Elegast · August 23, 2019, 10:13pm

It didn’t really matter since both worked, but I ended up using the code from Hacd latest reply. Thank you for all the help (and pointing to the latest version).

HiEv · August 23, 2019, 10:24pm

Just as an FYI, but Hacd’s code won’t work properly when $number1 has the largest value. For example:

<<set $datamap to [
	{ varName: '$number1', value: 15 },
	{ varName: '$number2', value: 8 },
	{ varName: '$number3', value: 5 },
	{ varName: '$number4', value: 4 }
]>>

<<set _largestIndex to 0>>
<<set _secondIndex to 0>>
<<for _i=1; _i < $datamap.length; _i++>>
 <<if $datamap[_i].value > $datamap[_largestIndex].value>>
  <<set _secondIndex to _largestIndex>>
  <<set _largestIndex to _i>>
 <</if>>
<</for>>

In that example, $datamap[_i].value will never be larger than $datamap[_largestIndex].value, which means that both _secondIndex and _largestIndex will still be pointing to index 0 after the <<for>> loop is done.

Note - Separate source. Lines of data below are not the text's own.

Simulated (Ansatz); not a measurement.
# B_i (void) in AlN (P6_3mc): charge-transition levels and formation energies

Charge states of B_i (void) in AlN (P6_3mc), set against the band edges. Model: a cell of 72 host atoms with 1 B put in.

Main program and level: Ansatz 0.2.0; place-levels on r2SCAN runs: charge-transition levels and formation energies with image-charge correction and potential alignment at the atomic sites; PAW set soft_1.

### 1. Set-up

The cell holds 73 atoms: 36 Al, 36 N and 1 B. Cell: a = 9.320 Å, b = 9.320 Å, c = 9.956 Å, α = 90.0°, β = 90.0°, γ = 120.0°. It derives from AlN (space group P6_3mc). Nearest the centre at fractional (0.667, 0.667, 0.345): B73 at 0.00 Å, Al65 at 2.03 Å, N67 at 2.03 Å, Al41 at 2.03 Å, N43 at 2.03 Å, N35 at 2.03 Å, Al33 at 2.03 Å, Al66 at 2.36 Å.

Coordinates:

As a fix, you’ll want to do this instead:

<<if $datamap[0].value >= $datamap[1].value>>
	<<set _largestIndex to 0>>
	<<set _secondIndex to 1>>
<<else>>
	<<set _largestIndex to 1>>
	<<set _secondIndex to 0>>
<</if>>
<<for _i=2; _i < $datamap.length; _i++>>
	<<if $datamap[_i].value > $datamap[_largestIndex].value>>
		<<set _secondIndex to _largestIndex>>
		<<set _largestIndex to _i>>
	<<elseif $datamap[_i].value > $datamap[_secondIndex].value>>
		<<set _secondIndex to _i>>
	<</if>>
<</for>>

Now that code should work for all cases.

Enjoy!

Elegast · August 24, 2019, 12:49am

You are right, I hadn’t noticed as it didn’t gave an error.

Thank you for all the help!